Freight Operators’ Peak Shipping Season Is Crumbling
The peak shipping season is fizzling as overstocked retailers cancel overseas orders and freight companies scale back expectations for heavy freight volumes heading into the holidays.
Typically in the last quarter of the year, cargo carriers from container lines to parcel operators bulk up their profits on strong demand. But a range of measures of shipping demand across the U.S. are sliding, freight rates are falling as a result, leading carriers to pull back capacity amid concerns a deeper downturn is coming.
The rapid reversal in a freight market that was booming earlier in the year, when tight capacity and rising shipping prices brought big profits to the transport and logistics sector, will loom over earnings starting this week. Operators are set to begin reporting results based on growth that is already showing signs of hitting the brakes.
Trucking bellwether J.B. Hunt Transport Services Inc. on Tuesday evening reported that revenue remained flat in the third quarter compared with the prior quarter at $3.84 billion and that the company anticipates a weakened peak season. Warehousing giant Prologis Inc. is expected to report earnings on Wednesday.
“The growth in U.S. import volume has run out of steam, especially for cargo from Asia,” said Ben Hackett, founder of Hackett Associates and the author of the Global Port Tracker report issued by the National Retail Federation. “Recent cuts in carrier shipping capacity reflect falling demand for merchandise from well-stocked retailers, even as consumers continue to spend.”
The NRF report is one of several measures showing shipping volumes slowing sharply from August to September, signaling waning demand rippling through supply chains even as retailers are lining up goods for the traditional sales season.
The Global Port Tracker report projects that imports into major U.S. seaports will be down 4% in the second half of the year after expanding 5.5% year-over-over in the first six months of 2022.

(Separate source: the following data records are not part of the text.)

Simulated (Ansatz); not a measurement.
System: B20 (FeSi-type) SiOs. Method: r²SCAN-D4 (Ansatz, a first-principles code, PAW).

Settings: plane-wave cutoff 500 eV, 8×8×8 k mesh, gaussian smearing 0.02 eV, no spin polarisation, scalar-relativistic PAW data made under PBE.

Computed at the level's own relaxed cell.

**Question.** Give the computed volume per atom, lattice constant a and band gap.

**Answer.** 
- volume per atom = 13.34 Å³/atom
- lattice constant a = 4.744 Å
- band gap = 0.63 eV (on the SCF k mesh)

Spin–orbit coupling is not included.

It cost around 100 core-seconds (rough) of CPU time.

Descartes Datamyne, a data analysis group owned by supply-chain software company Descartes Systems Group Inc., suggests an even steeper decline based on its tracking of inbound trade volumes.
Their report earlier this month said September container imports, measured in 20-foot-equivalent units, were down 11% year-over-year and were off 12.4% from August, an unusually sharp falloff in the months considered the height of the peak shipping season. Container imports from China, where manufacturers of goods including furniture, toys and electronics stuff boxes bound for U.S. retailers, tumbled 18.3% from August to September.
Many retailers pulled peak season orders in early this year to avoid a repeat of 2021 when supply-chain congestion caused delays and product shortages during the holidays. Many merchants now are coping with overstuffed warehouses after consumers shifted their spending this summer and fall from household goods, electronics and furniture to travel and dining out.
The slowdown in imports is already hitting rail volumes. Average weekly loads carried in intermodal operations, a combined truck-rail service favored by retailers, fell 4.8% year-over-year in September, according to the Association of American Railroads. The volume was also 5.4% below August levels.
Trucking business, too, shows signs of moderating.
FTR Transportation Intelligence said in a report Monday issued through Truckstop.com, a load board matching truckers and available loads, that spot-market business on the West Coast recently fell to its lowest level since May 2020 and that demand in the Southeast “fell sharply after recent strength.”
The falling demand is sending freight rates into an unseasonable decline. DAT Solutions LLC, another load board matching truckers and loads, said the average spot rate for truckload vans fell from August to September for the first time since 2015.
Container shipping rates that hit record highs last year have also pulled back sharply, although they still remain above 2019 levels. That is providing relief to shippers after skyrocketing prices over the past year strained logistics budgets.
Tom France, vice president of logistics at Trane Technologies, which makes heating, ventilation, and air conditioning systems, said last month that truckload, ocean and air rates were falling rapidly. “We are breathing a sigh of relief because rates are coming down and capacity is available,” he said.
Mr. France said his ocean rates alone were down to about $5,000 from $15,000 a year ago. “Talk to me tomorrow,” Mr. France said, “it may be lower.“
Tim Smith, director of global transportation and logistics at Old Time Pottery, a Murfreesboro, Tenn.-based discount home-goods retailer, said ocean carriers are calling regularly to offer contracted rates for space on container ships through the middle of 2023.
“Not only are the steamship lines reaching out inquiring about contracts, but they’re aggressively following up when you don’t get back to them immediately,” Mr. Smith said.
The peak shipping season cascades down into package transport, as United Parcel Service Inc., FedEx Corp. and others typically handle growing volumes as the calendar counts down to Christmas. Even that high-profit business comes with warnings this year.
A Citi survey of shippers this month found many moderating their outlook, with 22% expecting to ship more this year than last year compared with 38% that expected to ship more at this time last year. Citi analysts say they expect a “weaker peak season and a large amount of uncertainty in terms of the magnitude of demand.”